My Take | What geometry can teach us about rights, equality and politics
- Appealing to self-evidence is no royal road to truth, rather it can lead us astray, into falsehood

There is the old chestnut about Abraham Lincoln learning Euclid’s geometry to understand logic and reasoning better. More importantly, he wanted to know what the US constitutional framers meant by “self-evident” and “all men” (or universality).
By the time he entered Congress, he had mastered the first six books of the Elements, which has a total of 13 books (or chapters). While it was no doubt admirable for an adult, any adult, to aim at self-improvement, it’s not for nothing that this greatest of maths textbooks has its particular title: it is elementary.
Most intelligent schoolchildren, if they are so inclined, can probably work through all the propositions in the Elements, given time and patience. There is a reason for that. Most of the “proofs” in the text would not have passed muster with professional mathematicians, not just today’s but those in the 19th century, when Europeans such as Cauchy and Weierstrass started setting rigorous standards of maths proof.

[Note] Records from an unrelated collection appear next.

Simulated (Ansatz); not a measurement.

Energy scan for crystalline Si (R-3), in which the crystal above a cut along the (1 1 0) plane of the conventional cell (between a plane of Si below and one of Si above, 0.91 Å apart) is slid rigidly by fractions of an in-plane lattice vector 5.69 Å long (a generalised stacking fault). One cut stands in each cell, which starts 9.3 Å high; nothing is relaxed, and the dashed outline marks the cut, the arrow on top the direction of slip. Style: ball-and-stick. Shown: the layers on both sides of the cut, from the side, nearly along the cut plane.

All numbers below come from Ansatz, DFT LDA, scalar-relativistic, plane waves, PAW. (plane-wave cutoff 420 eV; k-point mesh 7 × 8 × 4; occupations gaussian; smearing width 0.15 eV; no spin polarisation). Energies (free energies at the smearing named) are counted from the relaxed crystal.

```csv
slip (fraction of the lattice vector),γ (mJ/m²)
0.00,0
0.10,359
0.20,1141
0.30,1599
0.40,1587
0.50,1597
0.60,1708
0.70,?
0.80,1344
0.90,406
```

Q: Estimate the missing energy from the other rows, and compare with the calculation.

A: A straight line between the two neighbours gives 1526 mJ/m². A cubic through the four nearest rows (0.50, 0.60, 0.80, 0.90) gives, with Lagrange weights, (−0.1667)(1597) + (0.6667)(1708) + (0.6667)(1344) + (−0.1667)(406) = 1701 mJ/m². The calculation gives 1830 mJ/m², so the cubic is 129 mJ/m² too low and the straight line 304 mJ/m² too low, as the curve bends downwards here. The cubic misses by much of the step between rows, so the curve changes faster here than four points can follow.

As the great logician and philosopher Bertrand Russell once said, few propositions in Euclid deserved to be taken seriously. One exception is the fifth postulate, the one that your primary schoolteacher might explain as “parallel lines never meet”. There are five postulates at the beginning of the Elements.
Americans, from the inception of their country, have always insisted on dressing up self-interests with grandiose claims.
They are called postulates because they are only defined, not proved, by appealing to our “intuition” or sense of self-evidence. They are said to be needed if you want to proceed with the proofs in the rest of the text.